The Five Best Fall Albums
Ha! Now that I've revealed the five best albums that replicate "Falling Leaf Syndrome," a very serious condition for which you should consult your doctor, I'm taking the opportunity to discuss the five best albums by the only band smart enough to name themselves after a season.
Now, as anyone who follows the Fall knows, they're really not so much a band as a paramilitary regime led by Mark E. Smith, a guy who likes to drink a bit and occasionally slug his band members for missing notes. He's had a few long term employees who hang on for the benefits--though the dental care is typically British--but mostly it's an interchangeable bunch of robots who either marry Smith or end up disappearing in a lake of fire.

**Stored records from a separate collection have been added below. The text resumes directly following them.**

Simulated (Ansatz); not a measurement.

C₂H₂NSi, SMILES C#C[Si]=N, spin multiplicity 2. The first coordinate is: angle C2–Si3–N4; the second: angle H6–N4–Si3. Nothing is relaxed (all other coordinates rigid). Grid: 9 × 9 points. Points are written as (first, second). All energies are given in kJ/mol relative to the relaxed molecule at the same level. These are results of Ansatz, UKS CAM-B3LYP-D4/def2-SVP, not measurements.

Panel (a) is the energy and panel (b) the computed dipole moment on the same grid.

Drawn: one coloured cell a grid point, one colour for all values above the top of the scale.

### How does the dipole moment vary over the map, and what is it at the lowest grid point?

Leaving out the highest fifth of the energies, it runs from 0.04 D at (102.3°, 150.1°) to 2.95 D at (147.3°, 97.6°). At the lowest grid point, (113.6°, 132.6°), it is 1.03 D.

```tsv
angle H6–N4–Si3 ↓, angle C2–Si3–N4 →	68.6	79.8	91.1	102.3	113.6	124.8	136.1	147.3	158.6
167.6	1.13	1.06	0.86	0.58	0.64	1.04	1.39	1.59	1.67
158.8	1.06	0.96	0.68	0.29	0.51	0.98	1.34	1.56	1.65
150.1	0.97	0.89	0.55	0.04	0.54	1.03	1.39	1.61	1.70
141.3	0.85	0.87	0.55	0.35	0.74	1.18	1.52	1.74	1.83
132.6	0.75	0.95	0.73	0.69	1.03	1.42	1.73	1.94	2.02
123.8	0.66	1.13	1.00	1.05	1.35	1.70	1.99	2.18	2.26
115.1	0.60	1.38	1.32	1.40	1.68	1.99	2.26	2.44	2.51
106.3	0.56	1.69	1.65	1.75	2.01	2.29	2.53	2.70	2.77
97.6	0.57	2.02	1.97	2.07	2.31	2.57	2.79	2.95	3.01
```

The Fall have recorded something like 150 albums, most of which are indistinguishable from each other. (And they've released several hundred live albums and compilations that each include one or two rarities to ensure the devoted go bankrupt or kill themselves in despair.) Smith is such a tuneless tunesmith that the only thing keeping him going is his ability to be more prolific with nonsense than yours truly. He could write List Of The Day.
Whittling their very large output to "Five" essential albums was impossible. And, trust me, among the 200 Fall fans still living, there is no consensus. This is what running a government in a very remote part of the world must be like. But maybe a little more violent.
Totale's Turns (It's Now Or Never) (1980): A live album is the best way to experience a band who never liked to practice and thrived on annoying the hell out of their audience. Smith's opening salvo, "The difference between you and us is that we have brains," surely endeared himself to his audience, who have continued to buy the band's albums, EPs, singles, videos, regardless of how horrible the effort. Some kids get hooked on drugs, others buy Fall albums.
The Wonderful And Frightening World Of The Fall (1984): Who knew these guys needed a producer? But damned if they didn't hire John Leckie to wipe their noses and suddenly they improved. There are others that think the real reason they improved is because Mark married Brix and let her in the band and knew more about music than just "hey, let's sit in a bag and scream!"
This Nation's Saving Grace (1985): Another one with the wife. And another winner. "I Am Damo Suzuki" acknowledges the Can lead singer and led an entire generation to discover the band that the Fall, PIL and Gang of Four all stole half if not all their ideas from--and then did them worse! "Paintwork" will encourage your visitors to leave your home. Brix eventually tired of the scene and started Adult Net, which didn't pan out too well. Hard to believe she needed to collaborate with these maniacs to do anything worthwhile but love is strange.
The Infotainment Scan (1993): With titles like "The League Of Bald-Headed Men," "Glam-Racket," "Paranoid Man In Cheap Shit Room" and "Why Are People Grudgeful?" which I'm being told is a Lee "Scratch" Perry cover (man, this music stuff gets complicated), the Fall left a brief major label affair to return to the indie world with their inability to sell records intact. You'd think after 15 years of unsuccess they'd learn to sing ballads with girls' names in the titles (their cover of the Kinks' "Victoria" almost counts, but it's not a ballad) or something about how "love hurts and I'll never be the same." But NO, they have to be "difficult."
The Real New Fall L.P. (Formerly Country on the Click) (2003): At this point, anyone who still pays attention to these guys deserves an award. There is no way to keep up with the endless variations of releases and substandard live cuts and outtakes and alternate mixes and...it'd be a full-time job and you'd still have to hire an intern to keep it all straight. But with catchy titles such as "Open the Boxoctosis #2" and "Last Commands of Xyralothep via M.E.S." (who says they don't write ‘em like that anymore?), the Fall are ensured to survive for decades beyond this column.